The Zitron LALR(1) Parser Generator

It gives me great pleasure to announce the release of Zitron. This is a parser generator based upon a port of Lemon, the tool used in SQLite to parse SQL queries, written by the same author, DRH, a legend if ever there was one.

Zitron is quite extensively documented, and ready for action. Additional bells and whistles may well be added, but to indicate its state of readiness: included is a complete Zig port of Lemon, shown to produce byte-identical output when given several grammar files, including that of SQLite itself. Those are in C, naturally; Zitron has been adopted from this base to emit Zig, with some other affordances.

Look forward to seeing what you make of it, and perhaps with it.

25 Likes

This artifice, much like the EU, is guaranteed to please no one.

LOL. And yacc shaving (I didn’t realize it was spelled that way) is art. Zero shame. Would be curious about existing and future “changes” hinted, though - perhaps some lean the work away from shaving and toward an alternate motive?

2 Likes

It generally isn’t :slight_smile:

Where the future is concerned, I would rather show then tell.

As to differences from Lemon, first of all, it emits Zig, which has consequences. Lemon parsers rely extensively on macro preprocessing, an option I did not have. I found a project golemon, which is itself pretty remarkable: the author ported Lemon to Go, made it emit Go code, then ported Pikchr to emit Go code using golemon, all so that he could embed Pikchr diagrams easily in his Hugo-based blog.

That was helpful in establishing a strategy to defeat the macro monster. What Zig does have is comptime, so macros used for conditional inclusion were just translated to comptime if statements, and textual inclusion macros were replaced with a HashMap which finds bits of the template and replaces them with the needful.

There were further changes needed to make it possible to use try inside user code, which I consider a requirement. defer to the rescue!

None of that is user-visible, however. In terms of what is, I completely reworked options parsing to behave in a more familiar manner, and rigged it so that command-line options can also be supplied as build options, since Zig projects will presumably want to use Zitron from the Zig build system, a procedure I have documented.

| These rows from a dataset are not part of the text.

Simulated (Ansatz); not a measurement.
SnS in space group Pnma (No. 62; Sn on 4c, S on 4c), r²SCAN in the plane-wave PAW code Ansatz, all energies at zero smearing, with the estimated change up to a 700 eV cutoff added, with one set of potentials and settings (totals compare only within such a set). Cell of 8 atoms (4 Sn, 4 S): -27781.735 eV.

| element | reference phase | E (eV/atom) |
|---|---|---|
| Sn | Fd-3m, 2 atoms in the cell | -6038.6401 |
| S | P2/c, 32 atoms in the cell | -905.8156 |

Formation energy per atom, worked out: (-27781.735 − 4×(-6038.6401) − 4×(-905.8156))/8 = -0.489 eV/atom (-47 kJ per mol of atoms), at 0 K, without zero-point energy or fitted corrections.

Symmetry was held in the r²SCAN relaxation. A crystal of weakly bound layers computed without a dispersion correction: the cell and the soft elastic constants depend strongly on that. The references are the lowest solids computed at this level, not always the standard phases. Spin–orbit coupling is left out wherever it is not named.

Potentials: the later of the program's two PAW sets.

There are a number of special directives which are Zig-specific, C-specific build flags removed, and the like.

I also added a ‘ditto rule’ as syntax shorthand:

expr(A) ::= expr(B) PLUS expr(C). { ... }
  ``        expr(B) TIMES expr(C). { ... }
  ``        LPAREN expr(E) RPAREN. { ... }
  ``    ::= VALUE(A).

As an alternative to repeating expr(A) for each production (which is also permitted). Aesthetically I would suggest either including the optional ::=, or not, rather than both as in the example. That’s just to show that both are possible.

The named actions, and %impl directives which use them, are also novel. I’m pretty happy with how they turned out :slight_smile:

1 Like

Holy smokes; way-too-cool. Why is the density of witty transformations like “yak shaving” and “Heisenburg” (heisenbug, in another thread) so high in ziggit? (rhetorical)

Lovely, lovely project. I have been deeply in love for the longest time with lex, yacc, LALR parsing, GLR parsing and lemon. Thank you for putting in the time to do this.

One thing I have always wondered (and never have made time myself to do it) is why nobody has attempted to implement something like lemon but, instead of generating source code to be compiled, simply output the semantic information in a more universal format (JSON or JSON-like), then have a separate utility that can process that information and generate code for many different languages, or even use it at run-time, without generating any code, to create the parser – I think Raku does something like this.

Anyway. Thank you again. I will dive into the codebase out of pure joy.

2 Likes

Thank you for your kind words!

It’s been on my mind. Lemon (and therefore, Zitron) generates an SQL dump of some of the internal parser state. I don’t know the reason, but the flag to make it happen is present when SQLite (well, make) calls Lemon.

As it stands currently, this is just the symbols and rules. I have in mind to enhance the output with the rest of the parser’s internal state, the State, Config, and Action structures.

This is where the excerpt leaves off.